It should’ve been a trip about me and my family. Nothing else. But that’s not our reality. There’s always more.

Whilst in Tennessee, I stayed with my sister and her wife.
One night, more precisely just shortly after news hit about Botham Shem Jean being killed IN HIS OWN HOME by a white off duty police officer, I was sleeping on the sofa in the living room which is the room right by the apartment door.

At around 2am in the morning I woke up from someone knocking at the door. At first, I thought I was dreaming, but the knocking got louder and more persistent. Before I knew it there was another aggressive knock on the window…knock after knock after knock.

When I tell you that I was scared for my life I don’t mean that in the metaphorical way.
My whole body was reacting. I felt the trauma of every story heard, of generations oppressed, Tamir Rice, Michael Brown, Trayvon Martin, Alton Sterling and all the other names and stories surging through my veins.

I found myself on the floor, crawling to my sisters room because I knew if whoever was on the other side of the door had a gun and started using it, I had a better chance of survival if I was as close to the ground as possible. We know these things.

I found myself praying that whoever was out there wasn’t white. As long as they weren’t white, we’d be okay we, could figure this out. But if they were white and we opened the door, our black bodies would put our lives in immediate danger. I kept seeing Botham shot in his kitchen…
We made it through that night and the details are another story for another day.

Why am I telling you this story you ask?
Well, this experience is what I am reminded of when I hear the story of #BreonnaTaylor – it could’ve been me.

These kinds of daily experiences are what every black and brown person is reminded of – consciously or subconsciously, when we hear and see these stories. It adds layer upon layer on the Collective Trauma in our communities.

It could’ve been my sister. It could’ve been one of our friends. It could’ve been my father, brother, uncle, son or daughter.
Shot to death by police officers who were looking for someone who was already in their custody. Shot 8 times.

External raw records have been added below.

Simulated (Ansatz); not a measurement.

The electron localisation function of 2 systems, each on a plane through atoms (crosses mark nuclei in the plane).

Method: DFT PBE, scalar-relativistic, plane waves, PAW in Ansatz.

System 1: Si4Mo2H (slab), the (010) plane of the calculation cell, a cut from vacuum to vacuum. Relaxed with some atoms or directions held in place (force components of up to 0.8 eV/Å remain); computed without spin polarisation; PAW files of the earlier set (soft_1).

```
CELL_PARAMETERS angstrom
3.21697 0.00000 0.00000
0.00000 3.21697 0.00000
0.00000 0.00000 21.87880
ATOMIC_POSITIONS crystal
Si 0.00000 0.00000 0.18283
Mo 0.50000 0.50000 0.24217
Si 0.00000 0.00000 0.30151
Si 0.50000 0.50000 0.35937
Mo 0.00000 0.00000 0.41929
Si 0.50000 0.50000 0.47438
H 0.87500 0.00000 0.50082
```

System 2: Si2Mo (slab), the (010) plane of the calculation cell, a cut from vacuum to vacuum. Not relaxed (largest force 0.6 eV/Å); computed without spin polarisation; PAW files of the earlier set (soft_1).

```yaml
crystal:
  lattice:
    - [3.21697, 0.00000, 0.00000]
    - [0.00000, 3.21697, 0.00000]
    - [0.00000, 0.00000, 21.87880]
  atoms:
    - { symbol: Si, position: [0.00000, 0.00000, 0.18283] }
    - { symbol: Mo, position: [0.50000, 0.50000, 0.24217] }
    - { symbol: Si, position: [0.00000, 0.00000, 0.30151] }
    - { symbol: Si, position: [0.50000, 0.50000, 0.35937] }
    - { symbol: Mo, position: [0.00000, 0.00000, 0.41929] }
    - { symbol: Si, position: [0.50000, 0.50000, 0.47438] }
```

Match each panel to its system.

We live with that stress, tension and worry, that collective trauma, every day.

(PS: Do not @ me with ‘but the full story…’ – I read the full story. I know the details. But let me ask you this: Would she be dead if the police had a warrant for a home with white residents? Or more so, if she was white and she was dead, would you be asking me if I knew the whole story? I think not…)

I have no tears left to cry. I am so angry and feel helpless.

For those of you thinking ‘well but you’re not in that kind of danger where you live, you live in the UK….’

You don’t know the half of what I have encountered and many of us encounter on a regular here. I could tell you stories…from being asked to get out of my car by a heavily armed police officer with my hands behind my back because me and my friend ‘fit the description’, to being called a monkey by a group of white men in central London,  to all the things my black male friends experience even more frequently than me.

We might not be at risk of getting killed in the same way as our brothers and sisters in the US, but don’t be fooled, we are constantly being reminded of the fact that this system wasn’t built for us or with us in mind.

So no, we won’t stay silent. We will no longer stand by. We are going to rise up and we will bring change.

Enough is enough.

I will continue to educate myself (I may have just ordered so many books on amazon), will learn about ways of bringing social change, challenging the system and contributing to creating the Beloved Community I KNOW is possible.